I have 2 x 2N2222 BJTs powering 2 relays of 200mA each.
I am using 2 output pins with 500ohm resistors to power the transistors.
After powering it the circuit not working well, while replacing the relays with LEDs works well.
So I want to try and replace the 2 BJTs with 1 power FET. I have an IRFZ44N.
But after reading articles about the transistor, it seems like I cannot use it at all - looks like the gate needs +20V to work, while my AVR output 5V.
Is this true, and if so, what can I do?
That part needs 10V to turn on to a guaranteed resistance. It's shown in this part of the datasheet:
20V is the absolute maximum (never exceed) value for the voltage.
It's also a beast of a MOSFET to replace a 2N2222A. To operate from a 5V input, you need a "Logic Level" MOSFET. A 2N7000 (TO-92) or 2N7002 (SOT-23) might work for you, but personally, I like some of the Alpha Omega parts such the AO3422 (SOT-23). It's not only rated for 55V and >2A, but it will also work well with 3V drive.
Edit: Vgs rating, as I said above, is an absolute maximum rating. You must never drive the gate beyond 12V in either direction with respect to the source. It has nothing directly to do with what it takes to turn the MOSFET on or ensure that it is off.
For that, you need to look at the Vgs for Rds(on) specification. The spec says it will have a resistance of < 160m\$\Omega\$ if you drive it with 4.5V (5V will be at least as good). So, at 200mA, you'll have a voltage drop of only 32mV, pretty close to a perfect switch. It's also pretty good with only 2.5V drive.

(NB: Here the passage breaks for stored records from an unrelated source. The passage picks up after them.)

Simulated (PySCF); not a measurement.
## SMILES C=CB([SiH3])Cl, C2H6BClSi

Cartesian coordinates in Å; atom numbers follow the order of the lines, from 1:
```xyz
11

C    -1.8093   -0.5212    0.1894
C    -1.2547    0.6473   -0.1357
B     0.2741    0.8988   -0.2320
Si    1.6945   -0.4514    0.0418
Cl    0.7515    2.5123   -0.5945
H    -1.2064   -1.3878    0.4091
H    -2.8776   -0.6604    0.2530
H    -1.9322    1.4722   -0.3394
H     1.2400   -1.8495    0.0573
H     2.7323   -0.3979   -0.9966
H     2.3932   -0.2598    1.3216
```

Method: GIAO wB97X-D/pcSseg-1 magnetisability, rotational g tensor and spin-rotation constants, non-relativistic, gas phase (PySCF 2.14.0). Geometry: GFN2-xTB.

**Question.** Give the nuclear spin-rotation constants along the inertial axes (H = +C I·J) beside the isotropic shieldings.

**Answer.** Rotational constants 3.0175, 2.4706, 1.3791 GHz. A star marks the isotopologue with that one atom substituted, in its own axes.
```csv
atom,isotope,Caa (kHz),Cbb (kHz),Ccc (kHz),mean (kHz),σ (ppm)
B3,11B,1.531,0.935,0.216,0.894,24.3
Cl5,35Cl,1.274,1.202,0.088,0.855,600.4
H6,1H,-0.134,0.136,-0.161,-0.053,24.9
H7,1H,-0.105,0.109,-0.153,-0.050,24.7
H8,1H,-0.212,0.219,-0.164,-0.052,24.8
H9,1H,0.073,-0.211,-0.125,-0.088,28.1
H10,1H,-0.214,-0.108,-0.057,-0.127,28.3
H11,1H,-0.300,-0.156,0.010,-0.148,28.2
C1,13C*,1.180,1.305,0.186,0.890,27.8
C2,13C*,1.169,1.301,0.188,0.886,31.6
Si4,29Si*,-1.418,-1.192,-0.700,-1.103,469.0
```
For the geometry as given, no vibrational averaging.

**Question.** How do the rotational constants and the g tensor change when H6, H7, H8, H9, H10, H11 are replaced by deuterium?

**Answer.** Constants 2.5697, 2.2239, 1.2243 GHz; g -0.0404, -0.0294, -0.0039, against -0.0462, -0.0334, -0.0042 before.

You also need to know what it takes to turn the MOSFET off, and the threshold voltage Vth gives you a clue:
250uA is not completely off, so you want to get well below 600mV on the gate to ensure it's fully off, although typically 1V would be okay. Any CMOS output will easily do this, unless you're sinking a lot of current through it for some other purpose.